Local media in Thailand report that the revised casino law includes clauses that seem to prohibit operators from providing any form of remote gambling services to customers outside the casino premises.
After the State Council completed its study of the revised entertainment complex bill, The Bangkok Post reported on some key provisions of the bill on Monday, which will be reviewed by the cabinet on March 11.
According to reports, clauses 61 and 62 of the bill stipulate, "Online gambling and live broadcasting of gambling activities from the casino site are prohibited to prevent participation by people outside the casino."
This restriction will undoubtedly prohibit any form of remote betting through live broadcasting, a practice common in the Philippines, and is also likely to prohibit proxy betting, where remote players convey bets to someone inside the venue via phone.
Another amendment in clause 65 originally stipulated that Thai nationals must have at least 50 million Thai Baht (approximately 1.5 million USD) in their bank accounts to enter domestic casinos, but this provision has been canceled.

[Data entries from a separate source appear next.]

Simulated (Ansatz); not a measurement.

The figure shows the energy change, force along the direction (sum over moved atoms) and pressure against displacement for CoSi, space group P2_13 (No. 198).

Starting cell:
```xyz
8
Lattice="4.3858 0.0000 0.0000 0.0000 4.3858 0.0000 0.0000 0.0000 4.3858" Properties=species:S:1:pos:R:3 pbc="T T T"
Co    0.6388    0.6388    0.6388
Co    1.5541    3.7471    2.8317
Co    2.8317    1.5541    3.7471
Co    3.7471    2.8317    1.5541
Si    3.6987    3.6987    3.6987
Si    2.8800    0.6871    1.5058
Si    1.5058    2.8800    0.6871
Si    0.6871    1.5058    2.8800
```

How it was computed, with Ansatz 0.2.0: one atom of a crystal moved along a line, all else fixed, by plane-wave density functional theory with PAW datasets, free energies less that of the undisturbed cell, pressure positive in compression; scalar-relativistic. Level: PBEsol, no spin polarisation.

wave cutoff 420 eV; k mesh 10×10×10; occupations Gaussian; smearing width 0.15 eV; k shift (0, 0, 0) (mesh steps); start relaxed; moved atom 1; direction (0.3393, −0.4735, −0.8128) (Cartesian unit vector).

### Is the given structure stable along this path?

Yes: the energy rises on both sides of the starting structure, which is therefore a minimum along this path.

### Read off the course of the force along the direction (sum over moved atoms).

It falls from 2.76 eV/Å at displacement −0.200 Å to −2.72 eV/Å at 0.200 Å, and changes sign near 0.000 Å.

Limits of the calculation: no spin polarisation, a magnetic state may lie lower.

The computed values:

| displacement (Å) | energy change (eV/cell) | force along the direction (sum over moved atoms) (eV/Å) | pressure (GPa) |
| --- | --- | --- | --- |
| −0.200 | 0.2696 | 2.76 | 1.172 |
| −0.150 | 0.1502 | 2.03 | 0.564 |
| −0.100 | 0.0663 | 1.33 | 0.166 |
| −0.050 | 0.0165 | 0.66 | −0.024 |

This measure was added by the State Council to restrict entry to those with substantial financial resources.
Deputy Minister of Finance of Thailand, Julapun Amornvivat, recently stated that this would only push locals with less capital back to illegal casinos. Meanwhile, Resorts World Sentosa in Singapore (operator of Singapore's Sentosa Resorts World) indicated to analysts earlier that it would be difficult to commit to high capital expenditures for integrated resorts if the market size is reduced to mainly foreign tourists.